Entering The Execution Pipeline - Pentium 4's Trace Cache, Continued
As already mentioned in my description of the term 'µOP', those simple instructions are the language understood by the execution units. They are of a defined size and thus easier to be sequenced than x86-instructions that are of variable length. Once in the trace cache, Pentium 4 saves the time to re-decode repeating instructions. It can easier check for dependencies required for the branch prediction process. The trace cache ensures that the processor pipeline is continuously fed with instructions, decoupling the execution path from a possible stall-threat of the decoder units. This is particularly important in case of the high clock rate design of Pentium 4. The execution trace cache supplies the next pipeline stage with 6 µOPs every 2 clocks and thus 3 µOPs per clock, which is about as fast as what AMDs Athlon is able to do under ideal conditions.
Now there's quite a bit more to know about 'µOPs', decoders and the trace cache. First of all, those 'µOPs' are not exactly small. In fact they are considerably larger than an x86-instruction although they contain less information (most x86-instructions are represented by more than one µOP). The µOPs of Pentium III are known to be as large as 118-bit. Intel never reported the physical size of the execution trace cache and neither the size of Pentium 4's µOPs. We only know that the trace cache is supposed to contain about 12,000 µOPs. Looking at a die picture that I took by myself from the Pentium 4 die chips supplied by Intel to the press at Comdex and comparing the trace cache area with the L2-cache area it looks as if the trace cache is about 92-96 KB in size. It therefore seems to be a good guess estimating the size of a Pentium 4 µOP in the neighborhood of 64-bit.

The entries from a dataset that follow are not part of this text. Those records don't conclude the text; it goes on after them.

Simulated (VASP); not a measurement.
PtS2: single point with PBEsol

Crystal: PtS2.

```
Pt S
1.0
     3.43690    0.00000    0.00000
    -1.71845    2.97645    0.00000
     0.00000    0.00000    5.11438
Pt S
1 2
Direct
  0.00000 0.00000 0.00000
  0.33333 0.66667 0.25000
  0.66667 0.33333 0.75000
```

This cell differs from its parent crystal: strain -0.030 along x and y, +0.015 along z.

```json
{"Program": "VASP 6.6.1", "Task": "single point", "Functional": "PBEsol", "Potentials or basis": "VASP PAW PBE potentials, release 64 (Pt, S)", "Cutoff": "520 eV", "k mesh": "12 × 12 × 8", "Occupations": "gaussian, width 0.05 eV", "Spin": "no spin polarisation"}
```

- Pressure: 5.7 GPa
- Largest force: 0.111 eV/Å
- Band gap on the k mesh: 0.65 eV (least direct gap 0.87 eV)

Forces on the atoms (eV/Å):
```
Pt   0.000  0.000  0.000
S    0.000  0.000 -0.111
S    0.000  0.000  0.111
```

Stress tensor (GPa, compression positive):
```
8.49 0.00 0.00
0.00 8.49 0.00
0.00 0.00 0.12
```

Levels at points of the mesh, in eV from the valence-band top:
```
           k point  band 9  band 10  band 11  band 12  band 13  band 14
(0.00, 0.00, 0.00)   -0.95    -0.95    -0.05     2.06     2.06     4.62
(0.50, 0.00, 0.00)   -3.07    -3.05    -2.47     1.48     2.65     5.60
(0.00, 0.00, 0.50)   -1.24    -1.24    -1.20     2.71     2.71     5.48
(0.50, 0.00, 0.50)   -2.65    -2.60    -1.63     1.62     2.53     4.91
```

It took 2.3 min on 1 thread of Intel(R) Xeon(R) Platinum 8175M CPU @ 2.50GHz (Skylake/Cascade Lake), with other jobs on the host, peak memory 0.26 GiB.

96 KB is quite a considerable size and 6 times larger than Pentium III's 16 KB L1 instruction cache. However, Intel hasn't been wasteful with the space offered by Pentium 4's execution trace cache. Due to the fact that the trace cache stores decoded x86-instrutions, Pentium 4 is aware of what it actually does, wants, represents. The decoder units that feed the trace cache ensure that only those µOPs are stored in the trace cache that will actually be executed.